Honestly? Twice I’ve sat down and tried to watch Bernard Wicki‘s Morituri (alternately called Saboteur: Code Name Morituri), and both times I’ve lost interest and turned it off. Maybe I’ll give it another looksee.
The best thing that came out of this 1965 film was a short documentary about Marlon Brando giving interviews to junket whores during the Morituri junket, which happened at Manhattan’s Hampshire House (150 Central Park South), in the late summer of ’65.
Meet Marlon Brando was shot and edited by Albert and David Maysles and Charlotte Zwerin. It’s a great Brando personality piece, and a reminder that he was quite the flirt (he charmingly hits on a pair of young female journalists plus a pretty Puerto Rican female passerby with a young son), and that nothing ups your chances like being famous.

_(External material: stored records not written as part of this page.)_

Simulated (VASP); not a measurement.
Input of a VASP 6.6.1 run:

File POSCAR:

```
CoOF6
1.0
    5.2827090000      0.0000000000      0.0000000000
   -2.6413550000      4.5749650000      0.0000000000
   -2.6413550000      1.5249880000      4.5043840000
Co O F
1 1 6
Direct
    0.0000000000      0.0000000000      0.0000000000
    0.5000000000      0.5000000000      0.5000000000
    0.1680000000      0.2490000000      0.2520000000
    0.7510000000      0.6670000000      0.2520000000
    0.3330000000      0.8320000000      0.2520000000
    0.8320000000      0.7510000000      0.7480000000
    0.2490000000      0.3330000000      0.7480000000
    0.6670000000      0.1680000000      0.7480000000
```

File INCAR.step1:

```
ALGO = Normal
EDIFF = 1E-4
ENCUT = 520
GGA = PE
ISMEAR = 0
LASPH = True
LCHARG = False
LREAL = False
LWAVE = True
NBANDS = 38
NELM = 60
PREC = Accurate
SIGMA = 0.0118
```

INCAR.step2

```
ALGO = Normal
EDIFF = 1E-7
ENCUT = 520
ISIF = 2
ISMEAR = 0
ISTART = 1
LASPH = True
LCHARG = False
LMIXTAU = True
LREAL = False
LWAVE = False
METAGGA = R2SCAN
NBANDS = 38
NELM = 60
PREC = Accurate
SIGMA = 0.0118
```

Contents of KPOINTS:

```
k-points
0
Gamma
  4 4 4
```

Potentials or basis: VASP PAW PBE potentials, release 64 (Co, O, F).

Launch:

Boilerplate: “After having appeared in a series of box-office disappointments, Brando agreed to promote Morituri for 20th Century Fox by participating in a day-long press junket at the Hampshire House in New York City. Brando was praised for his performance in Meet Marlon Brando by critic Howard Thompson, to wit: “The actor was never more appealing than in this candid-camera cameo, his best performance.”
The documentary premiered at the New York Film Festival in 1966. Since then, it has aired on French television but was not shown in its entirety in the United States until Fandor made it available on 11.15.13.